MANOEL DE OLIVEIRA, CINEMA’S GREAT CHEFE, PASSES ON AT AGE 106
The Portuguese filmmaker Manoel de Oliveira died Thursday at the age of 106, as was announced by the producer Luis Urbano.
Manoel de Oliveira was the world’s oldest still-working filmmaker. Since the release of his first film in 1931 during the silent film era he shot more than fifty feature films and documentaries. His last three films were released between 2009 and 2012, “O Estranho Caso de Angélica,” (the strange case of Angelica), was his last feature-length film and was shown at the Cannes Festival that year.
He appeared as an actor in the first Portuguese talkie, “Song of Lisbon,” in 1933. But directing was what interested Manoel de Oliveira the most. After several documentaries he launched into feature filmmaking in 1942 with “Aniki Bobo,” a film about the lives of children in a disenfranchised area of Porto.
After the multi-part TV series “Ill-fated love” in 1979 starting in the mid-eighties Oliveira made new films at the clip of one per year. His 1985 film “Le soulier de satin” (the Satin Slipper), a seven-hour fresco. earned the Golden Lion at the Venice Film Festival.
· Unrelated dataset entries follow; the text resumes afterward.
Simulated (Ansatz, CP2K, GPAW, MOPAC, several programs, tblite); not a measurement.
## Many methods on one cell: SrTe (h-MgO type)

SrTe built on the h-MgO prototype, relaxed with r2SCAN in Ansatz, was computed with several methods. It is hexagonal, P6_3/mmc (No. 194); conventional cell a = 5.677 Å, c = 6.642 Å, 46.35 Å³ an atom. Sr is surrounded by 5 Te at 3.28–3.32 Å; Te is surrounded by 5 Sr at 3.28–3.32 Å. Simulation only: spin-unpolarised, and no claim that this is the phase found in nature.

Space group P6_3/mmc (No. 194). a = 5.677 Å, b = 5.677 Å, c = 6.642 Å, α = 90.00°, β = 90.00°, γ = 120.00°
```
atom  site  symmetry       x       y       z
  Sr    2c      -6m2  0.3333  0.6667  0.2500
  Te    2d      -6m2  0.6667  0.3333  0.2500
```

In 2014, as he was celebrating his 106th birthday and in spite of his declining health the director was keen on once again embracing his Portuguese audience when his latest film, a short called “O Velho do Restelo” (“The old man from Restelo”) came out in theaters. De Oliveira attended a premiere in his home country. A few days earlier, de Oliveira had received the insignia of the Grand Officer of the Legion of Honor (“La Légion d’Honneur”) from France’s ambassador to Portugal, Jean-François Blarel. This is France’s highest honor to be bestowed on an artist.
And an artist he was. De Oliveira, the crown in the jewel, leaves a great void behind him. Let his name be remembered forever by all who love and admire cinema.